Figure 1. The Fetch1 autonomous underwater vehicle (AUV), like other AUVs, is a kind of taxicab for sensors. This free-swimming robot is about 2 meters (m)/6.5 feet (ft) long, weighs about 100 kilograms (220 pounds), and can go 150 m (492 ft) deep. It can cover 16 kilometers (10 miles) before its batteries need to be recharged. The data from the mission are stored on two computers inside. Click image for larger view and image credit.
Figure 2. A side scan sonar towfish, showing the two sonar beams (top) and the resulting image created by the computer from the sonar echoes (bottom). Click image for larger view and image credit.
AUVs: Marine Science's Newest Tool
Mark Patterson
Expedition Leader — Bonaire
Associate Professor of Marine Science
Director, Autonomous Systems Laboratory
Virginia Institute of Marine Science, College of William & Mary
Arthur Trembanis
Project co-Principal Investigator
AUV Operations and Marine Geologist
Assistant Professor
University of Delaware
Watch the Fetch1 autonomous underwater vehicle (AUV) sample the water column.
Henry Stommel, an eminent oceanographer from Woods Hole, foresaw the day that there would be “a thousand swimming robots” in the sea. Autonomous underwater vehicles (AUVs) are the next big advance in tools for oceanography and national defense for several compelling reasons. AUVs can work 24/7 in conditions that keep research vessels at the dock. They provide a three-dimensional view of the water column more rapidly and less costly (by a factor of 8 to 10) as compared to ship-based surveys. They can bring sensors like side scan sonar close to the sea floor to produce superior data. And they can react to observations they make on the fly, investigate fast-changing features in the ocean, provide real-time data to ocean observing systems and their predictive models, and mitigate threats to our national security while protecting the environment.
We will be using two kinds of AUVs to map the reefs of Bonaire: one developed by Dr. Mark Patterson (the Fetch1 AUV) and two developed by Hafmynd ehf, a company in Iceland (the Gavia AUVs). One of the Gavia AUVs will be operated by Hafmynd and the other by the University of British Columbia. AUVs are taxicabs for sensors.
The Fetch1 AUV is shown in figure 1. It carries sensors to measure water quality (dissolved oxygen, pH, chlorophyll) and make images of the sea floor (using side scan sonar and underwater video). A movie of the Fetch1 AUV shows it performing a yo-yo maneuver over a coral reef in Florida (movie1auv.mov). The Gavia AUVs have similar sensors and also carry a type of sonar called multibeam, which can make images of the bottom at the same time it measures the surface topography.
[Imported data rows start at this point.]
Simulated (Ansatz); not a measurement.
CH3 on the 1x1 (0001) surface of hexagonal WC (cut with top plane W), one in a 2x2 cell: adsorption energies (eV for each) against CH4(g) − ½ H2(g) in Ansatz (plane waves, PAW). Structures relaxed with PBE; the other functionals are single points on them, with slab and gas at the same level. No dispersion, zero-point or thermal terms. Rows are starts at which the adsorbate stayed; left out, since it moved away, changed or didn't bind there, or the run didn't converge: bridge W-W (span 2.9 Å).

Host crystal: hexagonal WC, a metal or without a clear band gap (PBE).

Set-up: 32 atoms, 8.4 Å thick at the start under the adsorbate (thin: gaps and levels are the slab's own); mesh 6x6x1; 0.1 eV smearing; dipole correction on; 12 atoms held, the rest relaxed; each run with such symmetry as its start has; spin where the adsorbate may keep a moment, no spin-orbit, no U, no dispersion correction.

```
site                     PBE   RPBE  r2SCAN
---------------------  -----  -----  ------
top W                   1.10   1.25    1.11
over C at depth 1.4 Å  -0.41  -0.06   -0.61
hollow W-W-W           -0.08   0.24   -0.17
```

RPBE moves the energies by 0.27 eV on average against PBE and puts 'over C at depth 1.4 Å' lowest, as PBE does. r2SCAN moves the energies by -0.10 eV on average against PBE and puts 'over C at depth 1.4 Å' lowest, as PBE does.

Figure 2 shows the operating principle of high frequency side scan sonar. Two beams of sound travel sidewise from the body on which the transducers are mounted. The transducers both emit sound and listen to the returning echo. As the sonar travels over the bottom, it "paints" the sea floor with sound, in a line. The computer assembles the returning echoes line by line into an image that gives a two-dimensional representation of objects seen (including any acoustic "shadows" they cast). The body carrying the transducers can be towed (like the "towfish” shown in figure 2), or the transducers can be mounted on an AUV. One advantage an AUV has over a towfish is that it can swim more closely to the sea floor. This results in a superior image because the angle made by the sonar beam casts a nice shadow, showing the bottom in better relief. Another advantage is that the AUV is not connected by a cable to a ship at the surface like a towfish. If the sea is stormy, the cable pulls on the towfish and distorts the image it is trying to collect.
Figure 3. Examples of organisms imaged by high frequency side scan sonar. Even jellyfish and crabs can be imaged using an AUV. The side scan sonar image contains enough information for the human brain, or a trained neural network program, to recognize these fuzzy images. Click image for larger view and image credit.
Figure 4. A fun example of how the brain processes words using its own neural network classifier. Click image for larger view and image credit.
Another advantage of using side scan sonar and the related technology of multi-beam sonar is that objects not on the sea floor, but up in the water column, can be imaged, like fishes! So as the team maps the reef we hope to gain some idea of how fishes use the habitats around Bonaire. Patterson’s AUV lab at the Virginia Institute for Marine Science has already developed techniques for identifying fish (or terrorist threats) from side scan sonar images collected by an AUV. Figure 3 shows examples of how organisms that live in the water column show up on a side scan sonar image. The image gets analyzed by a computer program called a neural network which can work with fuzzy noisy images and still make an identification. This is similar to how the brain works with incomplete or noisy data. Earlier this year, the US Patent and Trademark Office issued US Patent #7,221,621 for this work. If you would like to see your own brain’s neural network classifier in action, check out figure 4. Just as the brain can still read words as long as the first and last letter is in the right place, the AUV can recognize different kinds of organisms if we train the neural network program properly. In the future, this approach may help count fish more effectively; Dr. Patterson helped develop the world’s first AUV optimized for fisheries oceanography now operated by the NOAA Southwest Fisheries Science Center. Eventually, AUVs will be used by all branches of NOAA to survey different marine environments. The NOAA Office of Ocean Exploration and Research is especially interested in seeing how well this technology performs on a coral reef.
The video images we get of the sea floor from the Fetch1 and Gavia AUVs will also help us look for new species as well as plan where we want to send our deep-diving trimix scuba divers to most efficiently use their bottom time. Here’s an example of the type of video imagery we hope to collect on this expedition. As the expedition progresses, we will be making side scan sonar, multi-beam sonar, and video imagery available in Google Earth for public use.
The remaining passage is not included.